Intelligence at critical point

Order chaos transitions in a neural network (LSTM) training process. Wei, Wenbo, et al. "Multiple Descents in Deep Learning as a Sequence of Order-Chaos Transitions." arXiv preprint arXiv:2505.20030 (2025).

My research on AI focuses on the complexity science and dynamics of deep learning models. Drawing from and dynamical systems and spin glasses, my work investigates how neural networks achieve optimal intelligence and generalization at the "edge of chaos" – the critical boundary between ordered and chaotic phases. This principle, inspired by natural systems like the brain, reveals that machine learning models perform best when their asymptotic stability hovers at this transition point, maximizing information processing and adaptability.

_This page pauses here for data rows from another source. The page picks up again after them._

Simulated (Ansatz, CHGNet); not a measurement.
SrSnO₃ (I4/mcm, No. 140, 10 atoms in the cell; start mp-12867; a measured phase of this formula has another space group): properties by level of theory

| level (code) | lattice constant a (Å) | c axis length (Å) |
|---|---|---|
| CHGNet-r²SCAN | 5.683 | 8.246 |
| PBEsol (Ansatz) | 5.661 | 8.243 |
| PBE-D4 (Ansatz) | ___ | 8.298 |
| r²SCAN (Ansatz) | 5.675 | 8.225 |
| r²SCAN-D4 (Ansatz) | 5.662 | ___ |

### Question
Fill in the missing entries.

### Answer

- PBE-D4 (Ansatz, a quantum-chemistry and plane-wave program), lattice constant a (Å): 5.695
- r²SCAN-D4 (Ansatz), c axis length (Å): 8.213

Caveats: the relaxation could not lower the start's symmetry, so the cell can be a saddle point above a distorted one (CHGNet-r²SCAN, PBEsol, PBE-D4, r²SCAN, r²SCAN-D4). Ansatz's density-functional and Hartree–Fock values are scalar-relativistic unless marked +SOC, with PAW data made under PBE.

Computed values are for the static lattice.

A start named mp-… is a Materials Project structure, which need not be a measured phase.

In "Optimal Machine Intelligence at the Edge of Chaos" (2020), we develop a general theory for non-linear systems, proving that the edge of chaos, analytically determined by the Jacobian norm, coincides with peak mutual information transfer. Validated on deep vision models like ResNet and DenseNet, training pushes networks toward this edge for superior accuracy.

Figure 1: Three phases of non-linear dynamical systems, from simple quadratic map to neural networks.

Extending this, "Asymptotic Edge of Chaos as Guiding Principle for Neural Network Training" (2023) maps training dynamics to spin glass phase diagrams. We provide a semi-analytical method to set optimal weight decay, ensuring models converge to the edge without manual tuning. This yields highest test accuracy and robustness against noisy labels, as models avoid overfitting shuffled data while fitting clean labels effectively.

Figure 2: controlling training at the edge of chaos prevents over fitting and under fitting, even under noisy labels.

In another work, "Multiple Descents in Deep Learning as a Sequence of Order-Chaos Transitions" (2026), we observe novel multiple descent cycles in overtrained LSTMs for sentiment analysis. These cycles align with order-chaos transitions, with global optima at the first, widest edge of chaos, enabling better weight exploration.

Fig 3: Multiple test loss descent matches exactly order chaos transitions in LSTM network.

Building upon such principle, we have got into top 10 positions in the below Competition in NeurIPS 2020:

Predicting Deep Learning Model Generalization Using Asymptotic Stability

L Zhang, S Li, L Feng
"Predicting Generalization in Deep Learning" Competition at NeurIPS 2020workshop, ranked 9th place

Theoretically, by treating neural networks as dynamical systems, 'knowledge' learnt in neural networks are possibly the metastable states of the system, and offers avenues to explore explainable AI through such states. Practically, these studies bridge physics and AI, offering principled training strategies for robust, high-performing models.